I'm cooler than you are. Why don't you fix your little problem and light this candle?

So spoke Alan Shepard to the technicians at Cape Canaveral, from his cabin in Freedom 7 as he awaited liftoff atop a 59 foot tall Redstone Missile to become the first american in space. This wasn't his only remarks as he waited out a one hour and twenty six minute delay on his back in the tiny cramped capsule. What made him so "cool" was an action he took earlier. Communicating to Gordon Cooper, a fellow astronaut in launch control, Shepard said, "Gordo, I've got to pee." "What ?", Gordo responded. "I've got to pee, I've been up here for ever", and so he did, which made him "cooler" than the rest.

I was a senior in high school and I remember the announcement over the public address system of this extraordinary feat. It was 9:30 in the morning on May 5th ,1961 and when they did light that candle, Shepard was blasted into space under 75,000 pounds of thrust, the capsule seperating from the rocket 10 seconds later, continuing skyward for 116 miles. Shepard described the ride as "painless, just a pleasant ride." Shepard's ride ended in the Atlantic Ocean just 15 minutes after it had began. It wouldn't be his last.

After graduating from the Naval academy in 1944, he served in World War II aboard the Destroyer COGSWELL in the Pacific. After the war he took flight training at both Corpus Christi,Texas and Pensacola, Florida and earned his wings in 1947. Assigned to Fighter Squadron 42 in Norfolk, Virginia, he subsequently served on various aircraft carriers in the Mediterranean. Upon graduating in 1952 from the Navy's Test Pilot School, Shepard did just that. He tested. From high-altitude tests on light at different heights, to experiments on the Navy's in-flight refueling systems, Shepard tested. From carrier suitability trials to trials of the first angled carrier deck, he tested. He flight tested a variety of new aircraft including the F11F Tigercat and the F8U Crusader. After attending and graduating from the Naval War College, Shepard was assigned to the staff of the Commander-in-Chief of the Atlantic Fleet in 1957.

In 1959, He was chosen as one of the seven original Mercury astronauts, and subsequently made the historic first flight into space, described above. On his second space flight, he went a bit farther, to the moon to be exact. As commander of the Apollo 14 mission, Shepard took on the challenge of the third lunar landing with fellow astronauts Edgar Mitchell, the lunar module pilot, and Stuart Roosa, the command module pilot. Shepard and Mitchell landed in the "hilly upland Fre Mauro region" of the moon and among other tasks, collected close to 100 pounds of lunar samples. Their accomplishments included:

  • The largest payload placed in lunar orbit.
  • The longest distance traversed on the lunar surface
  • The largest payload returned from the lunar surface
  • The longest lunar surface stay time (33 hours)
  • The longest lunar surface EVA (9 hours and 17 minutes)
  • The first use of shortened lunar rendevous techniques
  • The first extensive orbital science period conducted during CSM solo operations.

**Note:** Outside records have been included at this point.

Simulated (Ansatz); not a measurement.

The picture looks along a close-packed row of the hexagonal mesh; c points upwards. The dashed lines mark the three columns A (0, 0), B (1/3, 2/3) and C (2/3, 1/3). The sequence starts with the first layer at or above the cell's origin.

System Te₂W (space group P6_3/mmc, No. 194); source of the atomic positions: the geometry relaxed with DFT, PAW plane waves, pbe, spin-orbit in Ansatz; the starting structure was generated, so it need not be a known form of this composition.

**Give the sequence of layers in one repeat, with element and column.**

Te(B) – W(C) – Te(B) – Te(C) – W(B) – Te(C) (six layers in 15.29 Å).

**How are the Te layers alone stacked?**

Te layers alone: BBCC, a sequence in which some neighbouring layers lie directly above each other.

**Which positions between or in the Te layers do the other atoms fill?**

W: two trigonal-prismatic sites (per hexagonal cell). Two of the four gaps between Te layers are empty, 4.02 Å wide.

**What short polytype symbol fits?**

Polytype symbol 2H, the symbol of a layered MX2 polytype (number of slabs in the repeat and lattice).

Clearly, these were records at the time, later surpassed in nearly every respect.

In 1971, Alan Shepard resumed his duties as Chief of the Astronaut Office and served there until he retired on August 1, 1974. He later served as the President of the Mercury Seven Foundation, which provides college science scholarships for deserving students. Shepard and Deke Slayton, another Mercury astronaut, co-authored Moon Shot: The Inside Story of America's Race to the Moon (1994).

After a long battle with leukemia, Alan Shepard died at the age of 74, in 1998.